Swans: White Light from the Mouth of Infinity / Love of Life

In the half-decade since Swans reformed, they have hammered away at a monolithic, all-consuming sound with unwavering focus. The three albums they've released since Michael Gira resurrected the project—2010's My Father Will Guide Me Up a Rope to the Sky, 2012's The Seer, and 2014's To Be Kind—taken together with contemporaneous tours and live albums, all feel like variations upon a single theme, expressions of an essential Swans-ness.

For a while, though, they were the most mutable of bands. In a half-decade span beginning in the mid '80s, they swiftly transformed from bone-crushing no wave brutalists to God-fearing gothic rockers, and then to featherweight neo-folkies. White Light from the Mouth of Infinity and Love of Life, originally released in 1991 and 1992, respectively, marked the end of that metamorphosis, as the band settled into a sound at once songful and vast, luminous as a glass menagerie and forceful as a falling anvil.

The two albums have long been treated as minor works in Swans' discography: out of print for years, they were cherry-picked (alongside selections from 1989's major-label fiasco The Burning World and the Gira/Jarboe side project the World of Skin) for 1999's inauspiciously titled Various Failures 1988-1992. "I'm ambivalent about much of it, but then what do I know????" Gira has written of the music on that anthology. "Some of it is genuinely good I think. Anyway, I was learning (how to write a song) as I went."

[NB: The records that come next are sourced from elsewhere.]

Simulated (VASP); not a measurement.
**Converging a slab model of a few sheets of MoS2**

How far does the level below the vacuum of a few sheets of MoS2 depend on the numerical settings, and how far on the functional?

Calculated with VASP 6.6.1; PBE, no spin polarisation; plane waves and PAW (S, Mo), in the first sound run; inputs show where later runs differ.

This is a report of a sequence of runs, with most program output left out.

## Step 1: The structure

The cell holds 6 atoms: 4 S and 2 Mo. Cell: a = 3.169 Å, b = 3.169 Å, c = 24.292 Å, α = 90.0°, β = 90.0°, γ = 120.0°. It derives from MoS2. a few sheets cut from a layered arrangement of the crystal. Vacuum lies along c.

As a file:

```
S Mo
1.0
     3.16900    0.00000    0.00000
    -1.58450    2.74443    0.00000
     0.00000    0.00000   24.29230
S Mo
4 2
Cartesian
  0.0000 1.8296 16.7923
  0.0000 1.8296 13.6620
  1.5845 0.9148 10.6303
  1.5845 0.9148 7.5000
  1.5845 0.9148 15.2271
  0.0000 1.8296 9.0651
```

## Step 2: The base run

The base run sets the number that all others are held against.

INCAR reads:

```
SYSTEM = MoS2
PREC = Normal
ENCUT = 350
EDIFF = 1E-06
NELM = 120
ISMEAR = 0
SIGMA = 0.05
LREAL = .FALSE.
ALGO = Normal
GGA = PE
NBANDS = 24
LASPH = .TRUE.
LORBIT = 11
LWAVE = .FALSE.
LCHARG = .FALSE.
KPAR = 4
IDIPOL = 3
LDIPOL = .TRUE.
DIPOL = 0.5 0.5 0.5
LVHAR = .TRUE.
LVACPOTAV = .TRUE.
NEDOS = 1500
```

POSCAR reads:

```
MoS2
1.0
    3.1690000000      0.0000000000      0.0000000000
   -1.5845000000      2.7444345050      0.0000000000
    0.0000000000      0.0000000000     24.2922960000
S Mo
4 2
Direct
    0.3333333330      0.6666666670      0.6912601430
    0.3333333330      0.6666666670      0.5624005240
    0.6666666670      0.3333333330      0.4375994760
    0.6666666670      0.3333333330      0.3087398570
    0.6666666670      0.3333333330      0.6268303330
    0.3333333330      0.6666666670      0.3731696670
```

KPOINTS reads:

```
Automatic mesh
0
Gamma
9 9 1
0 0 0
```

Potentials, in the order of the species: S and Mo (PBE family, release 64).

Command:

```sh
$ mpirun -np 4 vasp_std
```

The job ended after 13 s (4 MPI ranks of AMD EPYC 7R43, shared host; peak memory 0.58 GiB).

It's true that the period marked a shift from pummeling mantras to something more "musical," with singing instead of shouting and cascading chords instead of just drop-tuned gut-punches. That said, even here, Gira's concept of "songwriting" remains idiosyncratic: there's little in the way of verse/chorus structures, mainly just mantra-like incantations and chords wreathed around gleaming pedal tones surrounded by wide-open expanse. Drummers Anton Fier (White Light) and Vincent Signorelli and Ted Parson (Love of Life) lay into their snares with military gusto, driving the music forward in surging tattoos, and their nonstop rattle contributes to a sensation of overwhelming excess. Close your eyes, and you can practically see the sounds exploding like fireworks against the darkness of your lids.

The textures and tone colors are well suited to Gira's favorite themes, like love, death, and the sublime. Where early Swans lyrics were notable largely for their grueling power dynamics and limitless abjection—see "Raping a Slave", "Filth", "Cop", etc.—here Gira explores a more nuanced perspective. It's hardly all kittens and rainbows; both albums are littered with ugliness, from the dirge-like "Better Than You" ("So glad I'm better than you," he sings, in the world's most dead-eyed Dear John letter) to the claustrophobic "Amnesia", where he tells us "sex is a void filled with plastic" and "everything human's necessarily wrong." Gira has rarely wallowed as beautifully as he does on "Failure", one of the great nadirs—in the best way possible—of the band's catalog. Over bluesy acoustic guitar and frigid digital synthesizers, his preacher's drawl drips like blood from a stone; it would be hard to imagine a voice with more gravitas. 

But Gira has never met a dichotomy he could resist—he eats love and hate, sprinkled with a bit of good and evil, for breakfast—and here we can see the pendulum beginning to tip from darkness back to daylight. "Her" wraps clanging, Children of God-style thunderbolts around one of the tenderest love songs Gira has ever written, and "Song for the Sun", "Love of Life", and "The Sound of Freedom" all stretch their arms wide to embrace the limitless possibility of the universe, anticipating the way that love and spiritual ecstasy will return to the fore in the group's post-reunion work, particularly on 2014's To Be Kind.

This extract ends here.